Andrew Sim presents as a very run of the mill, boy next door type, so it’s quite a surprise when he announces he’s bisexual. Much of his set concentrates on his sexual identity, coming out to his Mum, (who pipped him to the post on that revelation) and struggling for acceptance in a provincial Scottish town where he was beaten up for being different.

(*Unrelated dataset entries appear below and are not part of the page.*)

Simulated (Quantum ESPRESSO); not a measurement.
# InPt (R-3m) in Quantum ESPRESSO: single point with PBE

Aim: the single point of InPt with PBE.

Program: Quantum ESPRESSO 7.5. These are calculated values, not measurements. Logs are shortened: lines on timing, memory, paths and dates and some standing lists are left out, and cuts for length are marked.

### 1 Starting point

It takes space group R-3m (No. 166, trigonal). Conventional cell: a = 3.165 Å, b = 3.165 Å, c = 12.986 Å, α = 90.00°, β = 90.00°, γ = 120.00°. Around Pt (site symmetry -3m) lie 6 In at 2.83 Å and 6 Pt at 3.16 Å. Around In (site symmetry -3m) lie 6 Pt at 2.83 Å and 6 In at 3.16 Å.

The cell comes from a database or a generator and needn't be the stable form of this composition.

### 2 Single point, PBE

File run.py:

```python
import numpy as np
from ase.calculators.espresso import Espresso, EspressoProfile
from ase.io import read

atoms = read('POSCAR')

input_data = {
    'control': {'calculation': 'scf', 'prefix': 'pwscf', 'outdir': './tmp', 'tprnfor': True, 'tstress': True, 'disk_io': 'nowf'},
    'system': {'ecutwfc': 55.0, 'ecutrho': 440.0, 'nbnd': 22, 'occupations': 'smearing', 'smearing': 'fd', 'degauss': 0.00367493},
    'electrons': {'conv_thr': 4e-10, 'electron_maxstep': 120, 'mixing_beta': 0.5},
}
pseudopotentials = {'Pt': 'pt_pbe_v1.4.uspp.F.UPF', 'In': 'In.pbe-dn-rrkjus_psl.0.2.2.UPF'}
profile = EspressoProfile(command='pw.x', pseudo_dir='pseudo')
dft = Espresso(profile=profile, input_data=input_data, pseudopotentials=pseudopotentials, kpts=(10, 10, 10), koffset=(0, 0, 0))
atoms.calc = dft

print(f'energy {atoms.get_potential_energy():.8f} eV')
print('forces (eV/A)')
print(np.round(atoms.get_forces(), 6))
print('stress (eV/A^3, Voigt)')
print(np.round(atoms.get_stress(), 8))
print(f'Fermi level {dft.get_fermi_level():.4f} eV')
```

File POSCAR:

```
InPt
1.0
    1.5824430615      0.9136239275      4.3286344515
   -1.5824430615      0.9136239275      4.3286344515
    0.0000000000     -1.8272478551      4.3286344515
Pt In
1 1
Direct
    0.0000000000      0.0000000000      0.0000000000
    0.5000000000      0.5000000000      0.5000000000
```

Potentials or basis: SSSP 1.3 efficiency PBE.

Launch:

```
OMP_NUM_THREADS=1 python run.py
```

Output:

Sim, who is drama trained, has no problem in establishing a good rapport with his audience and the show starts with a ‘good person/bad person’ game, before dealing with weightier issues such as successful flirting techniques with men.  He doesn’t want to meet David, a sandal-wearing, quinoa-munching, philosopher type, but is instead looking for a ‘bear’  – like anti-immigration Terry from Bradford.  Happy to challenge our perceptions and looking to shock, Sim removes his top halfway through the show after asking the audience some fairly personal and mildly outrageous questions.  Beneath the comedy, its clear there are deeper questions that he wants to pose, and the narrative takes on a genuinely more serious tone : reports of his travels through the US touch on race relations and city gentrification, but he lightens this with some amusing quips. The laughs are plentiful throughout and Sim reads his audience well, luring them with a poignant story, before delivering a killer punchline. The finale of the set involves Sim miming to a techno soundtrack whilst creating a home-grown flashing light show. This bears absolutely no connection to what goes before, but is quite mad and ends the show with great energy and on an upbeat note.

With a likeable persona, Sim seems very at ease in stand up. Some elements flow in You Gotta Find Joy more easily than others and it would be interesting to see how he handles less personal issues from a comedy perspective, but for a first solo run, this is a noteworthy arrival.